At the risk of over-extending the metaphor, fever and incoherence are first cousins. Whether it is the fever of a passionate love affair or malaria, it works against reason. Fever and rationality often are at cross-purposes.
In the United States, the election of Donald Trump produced a fever. The news became feverish. Political debate likewise. And nowhere is our feverish behavior more pronounced than the commentary surrounding the investigation by Special Counsel Robert Mueller.
The President has been poked and probed by every imaginable adversary for over two years. First, the Clinton campaign. Then, after his election, the full array of denouncers kicked in—the news media, social media, and the variety of organizations he offended and offensive he has often been. This swirl of investigation and accusation was followed by House and Senate Committees and then the Special Counsel and his staff.
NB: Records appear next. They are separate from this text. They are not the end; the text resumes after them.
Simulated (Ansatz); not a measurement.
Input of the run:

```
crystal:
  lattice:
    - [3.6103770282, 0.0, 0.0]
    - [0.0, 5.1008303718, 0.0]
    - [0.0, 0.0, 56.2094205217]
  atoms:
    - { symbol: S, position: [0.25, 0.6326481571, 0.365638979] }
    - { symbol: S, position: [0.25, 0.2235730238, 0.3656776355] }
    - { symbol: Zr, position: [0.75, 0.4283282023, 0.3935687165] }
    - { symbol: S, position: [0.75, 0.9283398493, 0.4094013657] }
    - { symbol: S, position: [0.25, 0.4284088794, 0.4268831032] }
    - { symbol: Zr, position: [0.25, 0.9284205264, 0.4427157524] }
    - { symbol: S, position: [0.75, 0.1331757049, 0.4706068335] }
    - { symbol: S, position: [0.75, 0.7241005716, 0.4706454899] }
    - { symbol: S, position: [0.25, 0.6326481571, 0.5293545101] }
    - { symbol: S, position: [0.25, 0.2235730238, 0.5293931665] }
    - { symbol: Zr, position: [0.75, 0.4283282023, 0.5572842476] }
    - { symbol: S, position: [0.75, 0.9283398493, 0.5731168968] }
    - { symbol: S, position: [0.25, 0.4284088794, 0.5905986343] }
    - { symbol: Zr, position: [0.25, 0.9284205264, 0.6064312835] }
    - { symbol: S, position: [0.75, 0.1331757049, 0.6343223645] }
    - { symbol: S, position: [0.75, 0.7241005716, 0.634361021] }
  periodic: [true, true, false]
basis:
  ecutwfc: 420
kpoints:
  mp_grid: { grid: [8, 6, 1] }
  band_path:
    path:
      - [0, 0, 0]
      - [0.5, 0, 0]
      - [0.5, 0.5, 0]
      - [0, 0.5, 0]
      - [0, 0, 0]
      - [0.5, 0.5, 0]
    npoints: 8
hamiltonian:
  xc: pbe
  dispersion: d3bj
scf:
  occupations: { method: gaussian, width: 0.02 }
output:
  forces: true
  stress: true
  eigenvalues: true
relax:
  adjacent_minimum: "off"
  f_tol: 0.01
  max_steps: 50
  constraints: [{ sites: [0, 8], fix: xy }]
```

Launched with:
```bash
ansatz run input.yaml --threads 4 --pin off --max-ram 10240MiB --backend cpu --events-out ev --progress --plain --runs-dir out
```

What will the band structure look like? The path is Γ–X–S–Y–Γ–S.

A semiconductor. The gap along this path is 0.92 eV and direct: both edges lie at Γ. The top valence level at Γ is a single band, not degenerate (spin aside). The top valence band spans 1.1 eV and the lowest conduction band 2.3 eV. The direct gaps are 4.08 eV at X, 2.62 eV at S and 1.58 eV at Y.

If there is the proverbial smoking gun of criminality, it should have, by now, been revealed. And if Special Counsel, Robert Mueller, is as good as advertised he has certainly had enough time to put together a case. To-date Paul Manafort, Michael Flynn, and several minor functionaries have been charged and presumably have or will reveal what they know to lessen their penalties. One is left to wonder why Mueller cannot isolate the culpability of the President, announce his findings in that regard, and continue against the minor actors as warranted.
I will not cite the litany of important issues that require minute to minute attention from the White House, but there are a large number. It is time to “fish or cut bait.” As a former Assistant Attorney General in Missouri, I know that a criminal investigation opens up many avenues of inquiry and that it is hard not to prolong an investigation, but we are talking about the President.
We elect each President knowing that we are not electing an angel. One President in my lifetime, Bill Clinton, was impeached by the House of Representatives. Richard Nixon would have been, but he resigned. Another, Lyndon Johnson, stood aside from the nomination battle when his popularity sunk to the basement. And we have a mid-term election coming up which gives voters a chance, if they choose, to make Trump the lamest of lame ducks.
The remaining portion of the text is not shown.